Qwopus3.5-9B-Coder — INT4 (compressed-tensors, AWQ-style)

INT4 quantization of Jackrong/Qwopus3.5-9B-Coder, optimised for high-throughput batched inference on vLLM and SGLang.

Runs on a single RTX 3090 (24 GB) with 128K context and a 331K-token KV pool.

Why this quantization is non-trivial

Qwopus3.5 is a hybrid architecture: 8 standard full-attention layers and 24 GatedDeltaNet linear-attention layers. The linear-attention layers use fused projections (in_proj_ba, in_proj_qkvz) that are created at load time by vLLM/SGLang's stacked_params_mapping. Quantizing those layers to INT4 produces garbage output — they must stay in bf16.

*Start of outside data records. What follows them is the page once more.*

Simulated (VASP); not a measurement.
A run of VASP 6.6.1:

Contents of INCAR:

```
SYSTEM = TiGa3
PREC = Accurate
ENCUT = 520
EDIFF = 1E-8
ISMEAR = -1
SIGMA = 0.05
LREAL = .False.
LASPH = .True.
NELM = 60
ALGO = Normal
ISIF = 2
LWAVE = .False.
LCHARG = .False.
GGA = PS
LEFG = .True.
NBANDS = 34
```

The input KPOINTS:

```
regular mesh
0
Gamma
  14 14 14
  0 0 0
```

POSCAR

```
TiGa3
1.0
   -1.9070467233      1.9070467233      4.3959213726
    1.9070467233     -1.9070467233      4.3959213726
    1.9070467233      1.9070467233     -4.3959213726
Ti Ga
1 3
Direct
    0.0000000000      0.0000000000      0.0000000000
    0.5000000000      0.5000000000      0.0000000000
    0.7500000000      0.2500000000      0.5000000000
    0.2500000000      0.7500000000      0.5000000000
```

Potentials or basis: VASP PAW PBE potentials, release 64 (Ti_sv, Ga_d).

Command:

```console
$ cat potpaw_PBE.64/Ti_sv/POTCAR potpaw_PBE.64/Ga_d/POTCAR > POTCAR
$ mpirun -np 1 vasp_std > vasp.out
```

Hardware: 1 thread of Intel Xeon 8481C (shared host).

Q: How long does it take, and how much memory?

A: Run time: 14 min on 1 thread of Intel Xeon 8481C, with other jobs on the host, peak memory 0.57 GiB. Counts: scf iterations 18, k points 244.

This release includes that fix: all linear-attention weights are stored as bf16 originals in the safetensors file, while all standard attention and MLP layers use Marlin INT4 (group_size=32). No other published quantization of this model has this patch.

Quantization details

  • Tool: llmcompressor 0.10 with transformers 5.9.0
  • Format: compressed-tensors INT4, group_size=32, symmetric
  • Scale search: MSE observer (searches for the scale minimising mean-squared error, similar to AWQ's approach)
  • Calibration: HuggingFaceH4/ultrachat_200k, 512 samples, max_seq_len=4096
  • Linear-attention layers: left as bf16 (required for correct output — see above)
  • lm_head: not quantized

Usage

SGLang (recommended — 128K context on a single RTX 3090)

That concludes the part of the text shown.